Colbert remains enormously fond of those early shows, especially “Strangers,” which he likens to free-form jazz. But he said that when he began doing his location pieces for “The Daily Show,” the ones that evolved into “The Colbert Report,” he found great satisfaction in the craft of them. “I thought of it as making these little Chinese boxes, with intricate inlay,” he said. “I loved that. It’s like an artist known for his sculptures all made with found objects glued together with human bodily fluid, and then he’d photograph them, and the photographs would be burned and the ashes would be turned into a painting. But did you know he also made neat little wooden boxes?”

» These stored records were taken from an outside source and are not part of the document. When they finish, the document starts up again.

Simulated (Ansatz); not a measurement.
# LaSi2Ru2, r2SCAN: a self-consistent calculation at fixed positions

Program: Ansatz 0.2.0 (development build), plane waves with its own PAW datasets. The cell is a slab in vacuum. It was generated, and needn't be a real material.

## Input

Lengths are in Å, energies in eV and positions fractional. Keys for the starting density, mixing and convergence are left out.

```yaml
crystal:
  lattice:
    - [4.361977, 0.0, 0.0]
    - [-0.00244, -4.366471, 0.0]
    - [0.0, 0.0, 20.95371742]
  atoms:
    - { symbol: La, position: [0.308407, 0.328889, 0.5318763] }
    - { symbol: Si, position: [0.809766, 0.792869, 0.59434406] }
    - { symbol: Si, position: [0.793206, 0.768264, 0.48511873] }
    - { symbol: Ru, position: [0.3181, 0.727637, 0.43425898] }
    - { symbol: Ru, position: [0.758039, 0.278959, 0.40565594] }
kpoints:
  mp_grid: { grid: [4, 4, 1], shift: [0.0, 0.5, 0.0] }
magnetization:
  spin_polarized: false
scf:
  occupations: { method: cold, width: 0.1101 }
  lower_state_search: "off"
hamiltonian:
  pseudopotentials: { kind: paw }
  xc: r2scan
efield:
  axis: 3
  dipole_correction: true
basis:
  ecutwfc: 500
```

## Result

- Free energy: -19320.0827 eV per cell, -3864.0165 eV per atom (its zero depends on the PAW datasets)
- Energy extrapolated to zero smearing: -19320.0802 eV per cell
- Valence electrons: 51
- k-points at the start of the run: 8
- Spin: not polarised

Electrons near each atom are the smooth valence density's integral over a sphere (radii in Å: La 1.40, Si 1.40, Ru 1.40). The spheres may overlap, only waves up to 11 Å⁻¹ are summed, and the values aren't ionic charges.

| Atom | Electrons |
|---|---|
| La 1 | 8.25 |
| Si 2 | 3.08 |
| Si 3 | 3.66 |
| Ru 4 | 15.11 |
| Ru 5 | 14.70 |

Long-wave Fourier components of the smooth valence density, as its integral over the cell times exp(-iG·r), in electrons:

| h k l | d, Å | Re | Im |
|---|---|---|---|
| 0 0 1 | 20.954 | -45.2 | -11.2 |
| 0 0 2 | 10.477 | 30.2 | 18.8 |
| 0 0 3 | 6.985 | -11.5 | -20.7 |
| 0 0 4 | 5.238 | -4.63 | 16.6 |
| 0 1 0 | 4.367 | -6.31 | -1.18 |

By now Colbert and his staff, which numbers about 80, have the show down to something like a science. They call it the “joy machine,” with equal emphasis on the fun and the mechanics, and the engine runs practically nonstop, at very high r.p.m.’s. By 11 every morning, a rough plan for that day’s show is established and the writers — all of them brainy and most in their 30s — are sent off, usually in pairs, to come back with finished scripts in just a couple of hours. Editing and polishing goes on all day, and sometimes continues even after the taping is done, around 9 or so.
The show’s writing process is extravagantly wasteful. Colbert likes to say, “Let’s make it perfect and then cut it.” Every day enough good jokes or ideas are jettisoned to fill another couple of half-hours. Some are deemed too weak by Colbert’s demanding standards, some are put on hold for want of time on a given night and are then forgotten, and some are merely left behind as the show is swept along with the relentless news cycle. “The trade-off with the show is that you can have an idea and see it on TV that night,” Tom Purcell, the executive producer, says. “The downside is that you have to do it all over again tomorrow. It’s a hungry beast.”
Some good Chris Christie and Tim Pawlenty material had to be dumped, for example, when Christie and Pawlenty took themselves out of the Republican presidential race. Other promising bits abandoned recently were one about a porn bunker developed by some adult filmmakers in anticipation of the Mayan doomsday prophecy; one examining the possible Nazi past of the clothing company Hugo Boss; a piece about how it’s legal in 36 states for prisons to shackle pregnant inmates while they’re giving birth; and a little film clip about how Americans needed a new young woman to worry about, now that Amanda Knox has been freed. Colbert suggested that perhaps one of the interns could be put in a box and attacked by bees.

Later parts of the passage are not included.